Sep 19, 2013
Gaming fans worldwide are often split by their favouritism between PC gaming and consoles. PC gaming is often named ‘elitist’, whereas consoles are viewed as more casual. Gabe Newell has come out to say that he believes that the PC holds the most potential, and is where innovation occurs within the gaming industry. A gaming messiah to some, it seems Steam can currently do no wrong.
“It’s not on the consoles, it’s not on any of the closed systems where any of the innovation is happening; it’s happening to the extent to which openness is embraced by the underlying platform.”
Gabe believes that openness is equivalent to innovation, as anything is possible. This is why Valve have opted for a Linux-based Steam Box, with other platforms being too constrictive, resisting innovating for the future. They plan to unify the mobile, desk, and living room experiences through Linux. Of course, he is inclined to state that PC gaming is the best experience possible, yet bias aside, the man has a lot of logic on his side.
Devices such as tablets, smart phones, and smart TV’s all challenge the PC. They provide easy access to apps and websites you previously needed to boot your computer up for. And because of this, unless a PC is needed for a specifically lengthy or technical job, people are not using their PC’s. And with this, comes a lack of sales as the alternatives prove to be much more promising, and aesthetically more appealing than the classic powerhouse computer. People just don’t seem to want to sit at a desk anymore when you can browse on a different device in the palm of your hand. PC sales are in double digit declines, and despite all this, Steam is on the up. Gabe claims that Steam is “going up 76% year over year”, despite the recent trends in hardware. Something quite extraordinary.

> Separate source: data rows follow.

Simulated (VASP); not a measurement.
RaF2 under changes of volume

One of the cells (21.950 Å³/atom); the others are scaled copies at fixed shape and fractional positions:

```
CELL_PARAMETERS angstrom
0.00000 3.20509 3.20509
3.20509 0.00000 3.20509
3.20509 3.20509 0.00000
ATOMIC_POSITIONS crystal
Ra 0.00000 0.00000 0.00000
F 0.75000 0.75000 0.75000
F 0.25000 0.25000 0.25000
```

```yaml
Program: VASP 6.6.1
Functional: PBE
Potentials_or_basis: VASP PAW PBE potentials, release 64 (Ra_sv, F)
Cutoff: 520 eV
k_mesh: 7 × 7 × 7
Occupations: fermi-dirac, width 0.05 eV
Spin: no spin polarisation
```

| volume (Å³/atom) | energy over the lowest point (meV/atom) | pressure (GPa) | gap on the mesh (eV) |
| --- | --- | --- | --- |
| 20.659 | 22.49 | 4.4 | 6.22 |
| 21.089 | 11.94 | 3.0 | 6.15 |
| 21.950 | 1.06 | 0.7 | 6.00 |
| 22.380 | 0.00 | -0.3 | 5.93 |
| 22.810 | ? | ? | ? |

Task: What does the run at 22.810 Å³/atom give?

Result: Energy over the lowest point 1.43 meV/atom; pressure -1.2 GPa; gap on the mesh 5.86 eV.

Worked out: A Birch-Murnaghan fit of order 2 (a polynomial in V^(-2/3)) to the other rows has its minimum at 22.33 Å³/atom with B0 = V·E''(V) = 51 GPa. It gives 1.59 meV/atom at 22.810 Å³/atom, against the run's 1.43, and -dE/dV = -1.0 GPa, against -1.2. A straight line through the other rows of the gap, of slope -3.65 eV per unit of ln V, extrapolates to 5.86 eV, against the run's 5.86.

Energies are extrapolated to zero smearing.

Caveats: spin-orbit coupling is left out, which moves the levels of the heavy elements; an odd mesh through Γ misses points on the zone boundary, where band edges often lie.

Yet as the casual and mobile market expands, this questions whether the console is rendered more serious. People who previously bought a Wii for example, may be quite content with playing puzzle games on their iPad. So does that leave console users as a more serious gaming community? When consoles are costing from £350 to £450, it may put off those who are not dedicated to gaming. However, people may also question why they don’t just buy a better computer, and be able to play the same games on there, (except exclusives, of course).
As a platform, the PC allows pretty much anyone to develop and release their own independent game. And Valve is attempting to help this process, with Steam Greenlight. With this, comes a lot of new ideas that AAA titles, mostly released on consoles, cannot replicate. This is partly due to the financial risks, but when games are such huge hits, business is more important than money. But indie gamers who want to make a game for fun are at home on the PC, and have been doing so for some time. It is only with the release of the PS4 and Xbox One that Sony and Microsoft are making a big deal out of indie gaming. Sony dedicated 90 minutes to discussing indie gaming at Gamescom, and is sure to explode. Yet this is old news for those on the PC, years ahead of their console counterparts.
Digital distribution, as a method of selling games, was pioneered by the PC gaming market. Steam, Gabe’s distribution service under the Vavle moniker, was one of the first to offer such a model, and is a colossal success. Also, the free-to-play model that is becoming so popular on smart devices and on consoles, originates from the world of computer gaming. This trend is sure to continue into the next-generation, as many free-to-play games are available at launch, such as PS4’s Warframe and Driveclub. The concept of social gaming, with online multiplayer and co-operative games online only truly made a debut on current consoles, with the original Xbox and PS2 online capabilities being limited. The first console to attempt this, the Dreamcast, was nothing short of a failure. Yet the PC had this function for years. Also, MMO’s are becoming popular on consoles just now, again transferring from the PC, where the genre has been a staple for an age, with games like World of Warcraft and Everquest. Again, next-gen systems are finally getting the true MMO experience, with The Elder Scrolls Online, and recently Final Fantasy XIV: A Realm Reborn.
These facts show that there is truth to the matter, whatever your opinion on innovation in the industry. If the last few decades tell us anything, then it’s that innovation has largely been made on the PC, with current gaming trends having been commonplace on the PC for quite some time now. Lacking any mystic foresight, it seems Gabe may be correct when he explores how this is sure to continue.
Gabe Newell thinks that it is the innovation of the PC gaming market that has allowed his company to expand whilst the hardware it relies on is becoming less popular. Despite this, they are future-proofing the company to some extent, as news of the Steam Box is fairly imminent, moving their gaming experience from the desk to the comforts of the sofa, on your television. The Big Picture mode is just the start, allowing functionality with a controller, and easier access to your games. Recently they announced Family Sharing, responding to gamers outcries of being unable to lend digital copies of games, and also opening up to ‘borrowing’ games from friends. This could pave the way for rendering the physical format obsolete.
These are bold new moves from the company, and is something that console creators have not considered. If this trend continues, perhaps Sony or Microsoft will adopt it in the near future. Steam is now fully established as software and a digital distribution service, and is genuinely adored by the community. It seems now, if they focus on hardware, and overcome the lackluster appeal of the PC, then their legacy is sure to continue.